To call attention to Ohio’s prehistoric mounds, the summer of 2012 has been designated the Ancient Ohio Summer. “The Ancient Ohio Trail is a collection of travel routes to some 15 mound and earthwork sites across the central and southern portions of the state,” said Dr. Richard Shiels, director of the Newark Earthworks Center. “The Trail was developed over the past several years to showcase the world-class, prehistoric earthworks Ohio contains.”
Fascinating, you might say, but what does all of this have to do with birding? Because Ohio’s ancient mounds are scattered across the state, they encompass a variety of wildlife habitats. As a result, birding the Ancient Ohio Trail not only offers the opportunity to see a variety of avian species—possibly even a few new to you—but also the chance to visit prehistoric mounds and ancient earthworks at the same time. From suburban, parklike settings to rural areas of open fields, woods, streams, and mature forests, the Ancient Ohio Trail is both a travel and birding experience.
Someone who knows Ohio birding well and what species you’ll likely see along the trail is Jim McCormac, a BWD contributing editor and coauthor of the book Birds of Ohio (lonepinepublishing.com)
“Roger Tory Peterson himself couldn’t have laid out the Ancient Ohio Trail any better for the bird-seeker,” said McCormac. “If someone visits these sites, especially during the breeding season, they’re going to see scads of interesting birds. It’s as if the ancients strung these mounds in a line through southern Ohio’s best habitats. Fort Ancient and Fort Hill, for instance, are carpeted with old-growth forest and support an enormous variety of woodland birds. Sixteen species of warblers are possible, including cerulean, hooded, Kentucky, and worm-eating warblers and Louisiana waterthrush.”
McCormac continued, “Serpent Mound is smack in the midst of one of Ohio’s most specialized eco-regions, the Bluegrass Province of Adams County. The area is characterized by unusual cedar glade prairies that abound with rare plants and interesting birds. Prairie warblers and yellow-breasted chats are everywhere, and blue grosbeaks are fairly easy to find. The nearby Ohio Brush Creek Valley is home to Ohio’s only breeding population of chuck-will’s-widow.”
Following are descriptions of some of the better-known, not-to-be-missed sites along the Ancient Ohio Trail.
Great Circle Earthworks and Octagon Earthworks
Both located in Newark, Ohio, these two sites are world-class mounds. The Great Circle, an astonishing four football fields in diameter, was most likely a ceremonial site. “It’s definitely of a coherent geometric, scientific, and mathematical design,” said Richard Shiels. The circular enclosure is so large—big enough to contain 20,000 to 30,000 people—that the Ohio State Fair was held there in 1854. Several years later, Union Civil War troops trained within the high, earthen embankments of the circle.
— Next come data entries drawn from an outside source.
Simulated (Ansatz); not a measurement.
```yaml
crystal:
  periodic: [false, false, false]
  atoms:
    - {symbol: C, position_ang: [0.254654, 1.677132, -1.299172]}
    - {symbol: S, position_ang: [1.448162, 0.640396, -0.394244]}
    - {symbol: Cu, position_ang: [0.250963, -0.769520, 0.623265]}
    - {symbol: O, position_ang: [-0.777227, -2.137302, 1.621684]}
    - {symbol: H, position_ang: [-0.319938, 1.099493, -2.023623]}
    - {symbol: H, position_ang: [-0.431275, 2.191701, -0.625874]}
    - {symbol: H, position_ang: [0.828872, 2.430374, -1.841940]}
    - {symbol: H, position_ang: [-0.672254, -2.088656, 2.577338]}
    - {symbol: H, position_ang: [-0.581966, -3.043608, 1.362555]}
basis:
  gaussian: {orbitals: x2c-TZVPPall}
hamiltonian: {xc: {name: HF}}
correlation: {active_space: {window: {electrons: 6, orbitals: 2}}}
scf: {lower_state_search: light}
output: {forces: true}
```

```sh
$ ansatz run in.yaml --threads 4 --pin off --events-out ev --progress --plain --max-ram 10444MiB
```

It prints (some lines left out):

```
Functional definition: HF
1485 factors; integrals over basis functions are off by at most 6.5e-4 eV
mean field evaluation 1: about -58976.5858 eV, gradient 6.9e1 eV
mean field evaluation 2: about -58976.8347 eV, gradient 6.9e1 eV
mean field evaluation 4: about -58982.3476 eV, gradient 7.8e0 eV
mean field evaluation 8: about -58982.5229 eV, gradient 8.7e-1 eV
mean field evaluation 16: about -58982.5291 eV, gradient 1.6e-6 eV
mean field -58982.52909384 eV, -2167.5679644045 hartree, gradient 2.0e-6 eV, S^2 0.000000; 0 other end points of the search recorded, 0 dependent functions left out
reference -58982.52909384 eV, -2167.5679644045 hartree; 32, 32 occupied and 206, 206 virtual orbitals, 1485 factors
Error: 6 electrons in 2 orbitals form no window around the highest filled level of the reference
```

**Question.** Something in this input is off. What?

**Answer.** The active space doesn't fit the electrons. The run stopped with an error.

Just a few miles across town, the walls of Octagon Earthworks mark the 18.6-year cycle of the earth’s moonrises and moonsets. “It’s perfectly aligned cosmologically, kind of like a cosmic alarm clock for the ancients,” quipped Brad Lepper. Today, surprisingly, some 50 acres of Octagon Earthworks are encompassed by the Moundbuilders Country Club golf course. However, in 1892 the forward-thinking citizens of Newark voted to protect the mounds and keep them open to the public, so a visit is still free of charge. Just remember to duck if you hear someone yell “Fore!”
National Historic Park and Mound City
Located near Chillicothe, this national park highlights the Hopewell Culture of Native Americans. These people constructed conical mounds as well as earthen walls, often built in geometric patterns. “There are more than 100 prehistoric burial sites in the park,” said park ranger Melinda Repko. “Artifacts from all over North America have been found here, some of which are on display in the park’s Mound City Visitors Center.”
As with the Great Circle Earthworks in Newark, this site was also once a military encampment, named Camp Sherman. Today, archaeological excavations are ongoing at the park, so when you visit you may see scientists and students involved in an active dig.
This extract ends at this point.